By Contact Staff /  March 18, 2013;

A Tibetan college student being arrested by Indian police. (Photo: Phayul.com)

A Tibetan college student being arrested by Indian police.
(Photo: Phayul.com)

On March 12, the Tibetan Women’s Association (TWA) commemorated the 54th anniversary of the National Tibetan Women’s Uprising. On this day in 1959, thousands of Tibetan women peacefully protested against Chinese occupation of Tibet in Lhasa. The authorities responded with force, resulting in deaths, torture and many arrests.

The commemoration honoured not only those who lost their lives in this brutal crackdown but all past Tibetan female martyrs. This included leaders of the march who were massacred in 1966 east of Sera Monastery and the fourteen female self-immolators.

Hundreds of Tibetan women, including nuns, school girls and laywomen as well as foreign supporters took part in the function held at the Martyrs’ Pillar in Dharamshala.

Protester in Mc'leod Ganj (Photo: Lha)

Protester in Mc’leod Ganj
(Photo: Lha)

Addressing the crowd, TWA president Kirti Dolker Lhamo condemned China’s ‘brutal policies of bloodshed and provocation in Tibet’ and urged the UN to do intensive research on the actual causes of self-immolation. A new scholarship for female Tibetan students was announced and four books were released including translated editions of Jamyang Kyi’s ‘A Sequence of Tortures.’ Protestors then marched downhill to lower Dharamshala, chanting and raising banners.

Coinciding with the uprising, TWA organised a three day-long campaign in Delhi – ‘Tibetans stand together in Joy and Sorrow’ – which included a prayer meeting, women’s peace rally, silent protest, and all-women lobby campaign. On the first day, media attention was drawn to the campaign when a group of 13 Tibetan female students of Delhi University stormed the Chinese Embassy. In t-shirts with pictures of self-immolators they locked themselves together and shouted for China to ‘get out of Tibet.’

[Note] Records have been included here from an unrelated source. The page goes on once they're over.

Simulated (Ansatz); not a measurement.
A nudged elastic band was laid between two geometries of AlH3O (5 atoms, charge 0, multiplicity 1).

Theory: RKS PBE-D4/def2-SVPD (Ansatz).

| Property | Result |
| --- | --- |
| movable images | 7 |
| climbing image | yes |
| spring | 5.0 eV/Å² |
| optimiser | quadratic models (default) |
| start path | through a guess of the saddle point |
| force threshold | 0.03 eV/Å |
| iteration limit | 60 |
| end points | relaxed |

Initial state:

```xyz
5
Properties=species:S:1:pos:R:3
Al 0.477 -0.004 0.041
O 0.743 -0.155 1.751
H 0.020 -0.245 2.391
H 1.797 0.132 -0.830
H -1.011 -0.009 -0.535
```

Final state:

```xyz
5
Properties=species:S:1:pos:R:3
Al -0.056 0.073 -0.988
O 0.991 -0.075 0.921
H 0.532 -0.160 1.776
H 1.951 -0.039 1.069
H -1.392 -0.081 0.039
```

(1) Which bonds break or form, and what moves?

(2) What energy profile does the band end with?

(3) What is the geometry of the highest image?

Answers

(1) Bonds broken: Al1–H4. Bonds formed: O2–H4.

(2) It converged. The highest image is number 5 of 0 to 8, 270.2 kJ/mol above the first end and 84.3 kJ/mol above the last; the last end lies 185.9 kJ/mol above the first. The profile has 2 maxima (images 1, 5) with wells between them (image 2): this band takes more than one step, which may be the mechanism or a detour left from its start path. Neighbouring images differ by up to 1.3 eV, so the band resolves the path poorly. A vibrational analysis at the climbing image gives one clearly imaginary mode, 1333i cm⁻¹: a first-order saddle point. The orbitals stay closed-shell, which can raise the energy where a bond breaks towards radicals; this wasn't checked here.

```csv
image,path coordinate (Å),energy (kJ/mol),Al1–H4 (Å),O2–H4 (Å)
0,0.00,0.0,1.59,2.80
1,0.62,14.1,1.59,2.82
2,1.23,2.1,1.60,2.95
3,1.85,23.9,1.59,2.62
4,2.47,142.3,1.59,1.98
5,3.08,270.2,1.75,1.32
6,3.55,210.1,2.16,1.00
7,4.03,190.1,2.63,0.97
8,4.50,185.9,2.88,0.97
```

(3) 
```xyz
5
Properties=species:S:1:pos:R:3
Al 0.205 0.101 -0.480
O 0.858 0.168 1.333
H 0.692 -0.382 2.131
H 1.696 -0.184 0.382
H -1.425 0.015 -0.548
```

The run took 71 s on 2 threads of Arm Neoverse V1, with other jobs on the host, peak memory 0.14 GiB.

As part of their effort to ’empower Tibetan women to stand shoulder-to-shoulder with their male counterparts in society’, this month TWA also organised a 7-day leadership training course for nuns. ‘There is scope for nuns to be politicians and to be literary masters’ said Geshe Tharchin, member of the CTA. ‘It is important to participate in street protests but education is the best weapon we can use in the long run.’